Poisson-Gaussian Holographic Phase Retrieval with Score-based Image Prior

TL;DR

This paper introduces a novel algorithm for holographic phase retrieval under combined Poisson and Gaussian noise, leveraging score-based priors and providing theoretical convergence guarantees, with improved reconstruction performance demonstrated through simulations.

Contribution

It proposes the AWFS algorithm that integrates a score-based image prior into phase retrieval, addressing mixed noise conditions with theoretical convergence analysis.

Findings

Improved reconstruction accuracy over Gaussian or Poisson-only models.

Score-based prior outperforms DDPM, PnP-ADMM, and RED methods.

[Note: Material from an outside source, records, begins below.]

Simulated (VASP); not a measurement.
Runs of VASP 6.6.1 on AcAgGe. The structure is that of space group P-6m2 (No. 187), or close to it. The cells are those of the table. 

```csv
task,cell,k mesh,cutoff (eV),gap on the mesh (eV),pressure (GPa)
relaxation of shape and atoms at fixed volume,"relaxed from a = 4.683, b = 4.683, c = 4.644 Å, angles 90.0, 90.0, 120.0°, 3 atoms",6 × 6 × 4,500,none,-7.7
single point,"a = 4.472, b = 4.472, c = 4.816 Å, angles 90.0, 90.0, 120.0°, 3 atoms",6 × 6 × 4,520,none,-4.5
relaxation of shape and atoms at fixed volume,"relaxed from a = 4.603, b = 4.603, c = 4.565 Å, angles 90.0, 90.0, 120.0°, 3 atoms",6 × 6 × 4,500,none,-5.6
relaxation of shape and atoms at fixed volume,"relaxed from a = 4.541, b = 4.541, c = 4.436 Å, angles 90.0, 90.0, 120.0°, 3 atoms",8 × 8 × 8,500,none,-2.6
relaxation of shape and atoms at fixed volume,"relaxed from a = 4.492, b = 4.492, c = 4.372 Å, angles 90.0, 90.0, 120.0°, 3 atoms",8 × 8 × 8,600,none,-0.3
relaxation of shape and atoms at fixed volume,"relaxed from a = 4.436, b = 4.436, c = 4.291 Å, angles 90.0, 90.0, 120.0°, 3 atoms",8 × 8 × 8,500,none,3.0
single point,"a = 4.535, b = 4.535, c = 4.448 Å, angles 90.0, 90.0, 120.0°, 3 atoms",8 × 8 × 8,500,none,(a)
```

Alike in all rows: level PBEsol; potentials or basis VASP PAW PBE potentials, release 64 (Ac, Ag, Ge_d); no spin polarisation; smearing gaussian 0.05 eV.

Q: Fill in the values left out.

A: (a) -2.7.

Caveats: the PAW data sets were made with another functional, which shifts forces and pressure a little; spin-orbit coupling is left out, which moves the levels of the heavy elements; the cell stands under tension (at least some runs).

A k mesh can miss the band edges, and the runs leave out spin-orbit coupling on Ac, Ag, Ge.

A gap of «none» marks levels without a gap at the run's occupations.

Theoretical guarantee of critical-point convergence.

Abstract

Phase retrieval (PR) is a crucial problem in many imaging applications. This study focuses on resolving the holographic phase retrieval problem in situations where the measurements are affected by a combination of Poisson and Gaussian noise, which commonly occurs in optical imaging systems. To address this problem, we propose a new algorithm called "AWFS" that uses the accelerated Wirtinger flow (AWF) with a score function as generative prior. Specifically, we formulate the PR problem as an optimization problem that incorporates both data fidelity and regularization terms. We calculate the gradient of the log-likelihood function for PR and determine its corresponding Lipschitz constant. Additionally, we introduce a generative prior in our regularization framework by using score matching to capture information about the gradient of image prior distributions. We provide theoretical analysis that establishes a critical-point convergence guarantee for the proposed algorithm. The results of our simulation experiments on three different datasets show the following: 1) By using the PG likelihood model, the proposed algorithm improves reconstruction compared to algorithms based solely on Gaussian or Poisson likelihood. 2) The proposed score-based image prior method, performs better than the method based on denoising diffusion probabilistic model (DDPM), as well as plug-and-play alternating direction method of multipliers (PnP-ADMM) and regularization by denoising (RED).